THE CORPORATE LIBRARY

Related Party Transactions and Outside Related Director Information

Praxair, Inc. (PX)

3/21/2006 Proxy Information

G. Jackson Ratcliffe, Jr.'s son-in-law is employed by the Company and, during 2005, was a sourcing manager for the Company's Global Procurement and Materials Management function with cash compensation in the range of $100,000 to $120,000. Such non-executive employment does not violate the Board's independence standards for service on the Board and the Board has determined that such relationship does not otherwise impair Mr. Ratcliffe's ability to exercise independent judgment as a director.

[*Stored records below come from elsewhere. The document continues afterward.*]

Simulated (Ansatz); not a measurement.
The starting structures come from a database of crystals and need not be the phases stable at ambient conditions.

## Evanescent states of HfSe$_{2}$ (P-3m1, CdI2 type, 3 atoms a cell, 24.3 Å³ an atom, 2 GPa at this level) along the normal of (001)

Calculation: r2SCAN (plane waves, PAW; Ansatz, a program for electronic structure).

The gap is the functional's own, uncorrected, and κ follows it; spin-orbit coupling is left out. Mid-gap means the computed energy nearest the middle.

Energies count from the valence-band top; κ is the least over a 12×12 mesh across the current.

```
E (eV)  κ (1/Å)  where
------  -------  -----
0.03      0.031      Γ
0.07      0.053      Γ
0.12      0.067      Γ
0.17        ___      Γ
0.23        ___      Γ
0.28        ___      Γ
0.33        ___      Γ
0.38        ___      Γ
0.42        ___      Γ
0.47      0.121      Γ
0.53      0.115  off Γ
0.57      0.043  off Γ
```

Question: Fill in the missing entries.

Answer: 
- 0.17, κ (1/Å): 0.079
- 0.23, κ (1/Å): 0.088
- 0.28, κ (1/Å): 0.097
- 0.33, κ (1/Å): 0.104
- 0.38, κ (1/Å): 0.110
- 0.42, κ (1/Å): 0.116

3/10/2005 Proxy Information

G. Jackson Ratcliffe, Jr.'s son-in-law is employed by the Company and, during 2004, was a plant manager in the Company's Surface Technologies subsidiary with cash compensation in the range of $95,000 to $110,000. Such non-executive employment does not violate the Board's independence standards for service on the Board and the Board has determined that such relationship does not otherwise impair Mr. Ratcliffe's ability to exercise independent judgement as a director.

Acting through his wholly-owned Brazilian company, the brother-in-law of a Company Executive Officer, Domingos H. G. Bulus, sold to a Brazilian affiliate of White Martins Gases Industriais Ltda. ("White Martins", the Company's Brazilian subsidiary) high and low pressure industrial gases cylinders. The transaction amount was Reais200,000 (or $76,000 at an exchange rate of Reais2.63:US$1), priced on an arm's length basis and representing market value for the assets. The transaction was conducted under standard commercial terms. Under the facts and circumstances of the case, this transaction was deemed to not be a conflict of interest requiring a waiver under the Company's Compliance with Laws and Business Integrity and Ethics Policy.

Security Related Expenses:

For reasons of security and time management, the Board requires the Chief Executive Officer to use the Company's corporate aircraft (available for the Company's use through a time-share arrangement) for personal as well as business travel. The Committee considers this a Company benefit rather than a perquisite of employment and, therefore, has not included the value of this benefit in the Summary Compensation Table (Table 1). The aggregate incremental cost to the company for the CEO's personal use of the corporate aircraft in accordance with Board policy is: 2004, $162,050; 2003, $183,157; 2002, $96,905.

For reasons of security, Mr. Malfitano and his spouse had use of two company-paid cars and drivers while he served in Rio de Janiero as President of Praxair's Brazilian subsidiary in 2002 and 2003. The Committee considers this a company benefit rather than a perquisite of employment and, therefore, has not included the value of this benefit in the Summary Compensation Table (Table 1). The aggregate incremental cost to the company for the cars and drivers in Brazil is: 2004, none; 2003, $42,870; 2002, $73,718.

Club Memberships:

Three country club memberships are maintained by the Company for the purpose of business entertainment which memberships, by club rules, are in Mr. Reilley's name. By Company policy, reimbursement of club costs are authorized only when membership and use of the club facilities are judged to be important to the conduct of the Company's business. Mr. Reilley has not made personal use of these club memberships.

Financial Planning:

In each of the years reported in the Summary Compensation Table (Table 1), Messrs. Reilley, Angel, Malfitano and Fuchs each elected to receive Company-paid financial planning services. Except for Mr. Angel in 2003, the aggregate incremental cost to the Company for providing this benefit to an individual, in combination with other personal benefits and perquisites for that individual in a year, does not exceed $50,000.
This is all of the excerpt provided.